Stew Young, you are a bully!
Langford plans to sue highway protesters
Group should be on the hook for estimated $100,000 in policing costs, says mayor
Bill Cleverley, Times Colonist
Published: Tuesday, February 26, 2008
Langford plans to sue a group of protesters to recover the costs of their interference in construction of the new Trans-Canada Highway interchange near Spencer Road, Mayor Stew Young says.
"It's trying to get money out of people who can't rub two nickels together, but we have to go after some of them," Young said Monday.
Langford is still negotiating with the province over who will bear the cost of a massive RCMP operation about two weeks ago in which an estimated 50 to 60 officers surrounded, and then cleared away, a tree-sit protest in the woods between Leigh Road and the highway in order to make way for the interchange.
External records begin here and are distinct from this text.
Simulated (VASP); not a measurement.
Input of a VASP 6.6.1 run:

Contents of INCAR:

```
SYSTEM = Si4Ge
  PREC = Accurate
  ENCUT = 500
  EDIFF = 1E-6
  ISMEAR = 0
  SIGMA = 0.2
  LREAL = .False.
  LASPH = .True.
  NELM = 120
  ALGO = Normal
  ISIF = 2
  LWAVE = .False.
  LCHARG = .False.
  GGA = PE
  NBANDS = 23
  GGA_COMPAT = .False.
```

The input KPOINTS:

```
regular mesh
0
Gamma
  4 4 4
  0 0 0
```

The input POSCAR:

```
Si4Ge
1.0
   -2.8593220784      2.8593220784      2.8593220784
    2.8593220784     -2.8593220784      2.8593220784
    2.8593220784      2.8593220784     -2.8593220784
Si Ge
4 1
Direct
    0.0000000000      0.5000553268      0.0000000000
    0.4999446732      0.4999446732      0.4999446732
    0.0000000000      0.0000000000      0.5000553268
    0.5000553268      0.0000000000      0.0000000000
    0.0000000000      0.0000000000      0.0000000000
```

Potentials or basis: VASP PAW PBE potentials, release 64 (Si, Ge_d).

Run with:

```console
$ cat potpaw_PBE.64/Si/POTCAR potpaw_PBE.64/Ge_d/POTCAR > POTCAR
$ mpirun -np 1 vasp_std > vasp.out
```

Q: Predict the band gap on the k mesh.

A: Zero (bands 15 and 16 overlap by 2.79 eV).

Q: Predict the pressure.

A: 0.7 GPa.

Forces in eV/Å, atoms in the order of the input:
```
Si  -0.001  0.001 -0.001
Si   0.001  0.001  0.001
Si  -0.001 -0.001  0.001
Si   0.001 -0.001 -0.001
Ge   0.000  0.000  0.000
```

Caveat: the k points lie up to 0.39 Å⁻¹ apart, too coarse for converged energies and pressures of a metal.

That operation alone - in which three protesters were charged - could cost the municipality more than $100,000, Young said.
Prior to that, protesters, some covering their faces with bandanas, had turned away surveyors.
Since the operation, protesters have intermittently scaled trees and interfered with heavy equipment - sending workers home early and stopping work on the interchange that will provide secondary access to the Bear Mountain development and ease congestion on the highway.
Young said there are costs associated with the protesters' actions, and believes the municipality is within its legal rights to try to recover those costs from both the protesters themselves and the protest organizers.
"You may not be criminal, but if you put masks on and you block our surveyors and impede us ... then we can sue you for our costs. They may
not be criminally charged by the RCMP, but we're going to now go after damages," Young said.
"That's hilarious," protest organizer Zoe Blunt said yesterday when told of Langford's plans.
"I don't know what they're going to recover from people that they haven't already taken away - their backpacks, their shoes, their coats, their IDs, their wallets. I think he's beating his chest and he's trying to intimidate people."
Blunt said that unlike Young's "billionaire friends" her only asset is "a five-year-old computer." She welcomed meeting Langford's lawyers in court.
"We would like to see all the evidence of all the money that was spent and all the plans that were made and everything that had to do with the transfer of land; and all of their own assets and all of their interests they have in Bear Mountain and other resorts and other land and properties. We would like to get that all on the table," she said.
Ben Isitt, a protester and former Victoria mayoral candidate, said the move was "typical of Langford's bullying tactics to try to silence legitimate dissent."
"The campaign against the Bear Mountain interchange has been picking up steam and I think vested interests are obviously alarmed by the growing opposition so they're responding in different ways," he added.
Young said he understands that people might think the municipality is trying to intimidate protesters, but that is not the case.
"I don't want it to be a threat of a lawsuit. I'm just saying if you break the law in Langford, then I'll use whatever resources are then under the law to make sure that I recover some of the costs to the residents of Langford," he said.